I drove down from LeMarchant Road to Water Street last week and in doing so I had to pass St. Patrick’s, the church of my old west end parish. The now empty grey stone building glowered down on me. Somewhere in that ancient building was the pew by the pillar where our family knelt each week for Sunday Mass. I stopped the car on what was a cold morning and got out for a look around. There was the church itself and the deanery where the priest lived. There was as well the old Presentation Convent building. The school, by the church, still operates but it is no longer run by the Presentation Sisters. It was all part of St. Patrick’s.
With Christmas coming on last week, I was reminded how important a part of our lives that church was. It was the spiritual centrepiece of the season to us. The highlight of Christmas, of course, was Midnight Mass. We went as a family and sang the carols, sometimes in Latin, and did all the rest. Then we walked home to Pleasant Street where there was a steak dinner already cooked on the stove waiting for us. We called it steak, but it was really stewing meat from Casey the butcher down on New Gower or Metcalf and Roberts just a little further up the road. There were butcher shops and fruit stores all over the west end in those days.

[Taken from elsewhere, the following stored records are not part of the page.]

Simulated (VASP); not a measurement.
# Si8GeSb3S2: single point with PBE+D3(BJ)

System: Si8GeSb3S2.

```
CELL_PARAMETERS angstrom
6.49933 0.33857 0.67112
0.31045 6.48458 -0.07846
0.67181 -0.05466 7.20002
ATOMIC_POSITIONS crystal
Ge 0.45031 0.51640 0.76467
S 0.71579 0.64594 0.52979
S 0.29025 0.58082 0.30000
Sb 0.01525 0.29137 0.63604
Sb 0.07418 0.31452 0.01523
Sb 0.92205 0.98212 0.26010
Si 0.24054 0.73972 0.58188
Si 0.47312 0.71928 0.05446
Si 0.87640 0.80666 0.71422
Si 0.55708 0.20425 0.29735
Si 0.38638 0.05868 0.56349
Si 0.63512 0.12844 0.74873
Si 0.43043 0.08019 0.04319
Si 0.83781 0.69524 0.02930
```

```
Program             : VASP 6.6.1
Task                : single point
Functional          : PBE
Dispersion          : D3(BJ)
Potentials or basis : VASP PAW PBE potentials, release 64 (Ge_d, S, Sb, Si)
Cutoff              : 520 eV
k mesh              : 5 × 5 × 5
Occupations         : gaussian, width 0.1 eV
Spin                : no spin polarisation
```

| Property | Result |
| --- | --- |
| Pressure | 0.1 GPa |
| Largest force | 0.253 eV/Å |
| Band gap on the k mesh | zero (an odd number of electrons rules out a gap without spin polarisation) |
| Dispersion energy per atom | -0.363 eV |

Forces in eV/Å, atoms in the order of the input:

Religion was a much bigger part of our lives then. For the Christmas season we had an Advent wreath at school and another in our home. That is a wreath made of fir boughs with four candles on it. The wreath was lit with special prayers during the four weeks leading up to Christmas. There was also, you may remember, a concentrated effort in those days to “Keep Christ in Christmas”. The campaign was organized by the Knights of Columbus and pushed hard in the Catholic schools. That Keep Christ in Christmas campaign seems to have largely disappeared. By the way, woe betide any young student at our school who dared shorten the word “Christmas” into Xmas. Justice was swift although I’m not sure God actually had a problem with it.
Another part of Christmas I remember as being important were the Christmas raffles. They were run in December by various religious organizations. They were fundraisers. The one I vividly remember would be the Mount Cashel Raffle. It was run by the Irish Christian Brothers and some of the floor workers and helpers at the event were senior boys from the Mount Cashel Orphanage. I always found that particular raffle sad because at the heart of it were little boys who weren’t at home for Christmas. I am aware of that wonderful line from Dicken’s A Christmas Carol; “It is at Christmas that Want is most keenly felt and Abundance rejoices.
Standing this December in front of St. Patrick’s Church I can almost hear the ancient bells now silent that once boomed out over the west end of St. John’s. So much has happened over the years but having said that I will not be haunted by the Ghost of Christmas past but instead revel in the Ghost of Christmas present.
I look at the spire of St. Patrick’s and remember growing up in its shadow. They are happy memories from my formative years. Things have changed. I won’t have an Advent wreath but in another parish on Christmas Eve, I will still be at a Midnight Mass.